This section covers basic concepts that can be used to help spice up your computer graphics.
Adobe® Photoshop® and Illustrator® are both very powerful image editing/creation tools. Each has its own unique advantages and tricks. Both are designed not only to work in conjunction with one another, but were also constructed to have similar interfaces. So mastery of one helps you to learn the other fairly easily.
Some general things you may want to keep in mind when working with computer graphics, are basic design principles. We will briefly cover several of these concepts, as well as provide some insight into what types of file formats to use, and quality settings.
Essential Design Concepts
There are certain theories/concepts to consider when working on creating any kind of image, be it digital, or even when working with standard design formats: painting, photography, graphic design, etc... The key concepts that we will cover are:
Composition refers to the layout of the visual elements within the image. There is plenty of reading material available on the internet and in print about design and composition techniques. A couple of quick tricks of composition that we will cover are the "Rule of Thirds", and creating gutters/sight lines in images.
The "Rule of Thirds" is most commonly used when working with photography, but also applies to creating appealing graphic images. This concept emphasizes that moving the focal point of an image, or the subject, to a "third" of the overall composition will help to enhance the visual appeal. If you notice, the image to the right is divided up into 9 equal squares. The X's where the lines intersect represent each "third" of the photo. The flowers that are most in focus sit on or near these intersects. This image also employs "depth of field". Depth of field refers to when the objects closest to you are in focus, and as they get further away, are more blurred.

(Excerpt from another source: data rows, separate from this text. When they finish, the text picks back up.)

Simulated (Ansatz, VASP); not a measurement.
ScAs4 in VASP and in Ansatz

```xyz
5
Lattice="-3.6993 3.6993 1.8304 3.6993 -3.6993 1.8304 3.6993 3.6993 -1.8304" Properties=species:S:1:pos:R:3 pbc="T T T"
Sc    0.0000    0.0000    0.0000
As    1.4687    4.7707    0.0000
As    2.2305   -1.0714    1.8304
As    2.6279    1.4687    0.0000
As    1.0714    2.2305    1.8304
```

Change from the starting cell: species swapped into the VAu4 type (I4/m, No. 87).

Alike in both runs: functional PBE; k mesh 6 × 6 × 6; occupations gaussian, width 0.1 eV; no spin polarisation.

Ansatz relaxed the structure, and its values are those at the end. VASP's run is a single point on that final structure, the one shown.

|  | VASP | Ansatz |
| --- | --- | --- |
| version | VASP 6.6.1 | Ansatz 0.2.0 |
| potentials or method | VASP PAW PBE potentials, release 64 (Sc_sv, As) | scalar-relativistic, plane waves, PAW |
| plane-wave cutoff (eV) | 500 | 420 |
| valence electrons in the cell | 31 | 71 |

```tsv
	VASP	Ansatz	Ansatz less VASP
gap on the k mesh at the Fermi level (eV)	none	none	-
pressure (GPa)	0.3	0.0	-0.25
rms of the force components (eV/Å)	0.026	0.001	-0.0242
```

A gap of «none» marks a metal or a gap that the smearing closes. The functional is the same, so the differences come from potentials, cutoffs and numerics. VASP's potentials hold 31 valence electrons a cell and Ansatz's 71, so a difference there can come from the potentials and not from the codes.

The other quick compositional concept we will cover is creating gutters/sight lines in an image. A gutter is what is created by columns of text next to one another. For instance, in a newspaper, the space between each column of type is called a gutter. When used in graphics, gutters help to create sight lines which will help to guide the eye around the picture. Sometimes they are only implied, and are not as obvious as a blank space between texts. Sight lines can be created by contours in clothing, the natural flow of text, or clusters of similar colors. It is also helpful to use gutters/empty space to help reduce clustering of too many objects together. The corresponding photo is a good example of how implied lines of sight are created. The natural contours of this lighthouse stairwell help to lead the eye around the image. The lines and arrows show one way that eye can easily flow throughout the image. Also note where the stairwell and pole intersect is near the third of the photo, so the photo also uses the rule of thirds.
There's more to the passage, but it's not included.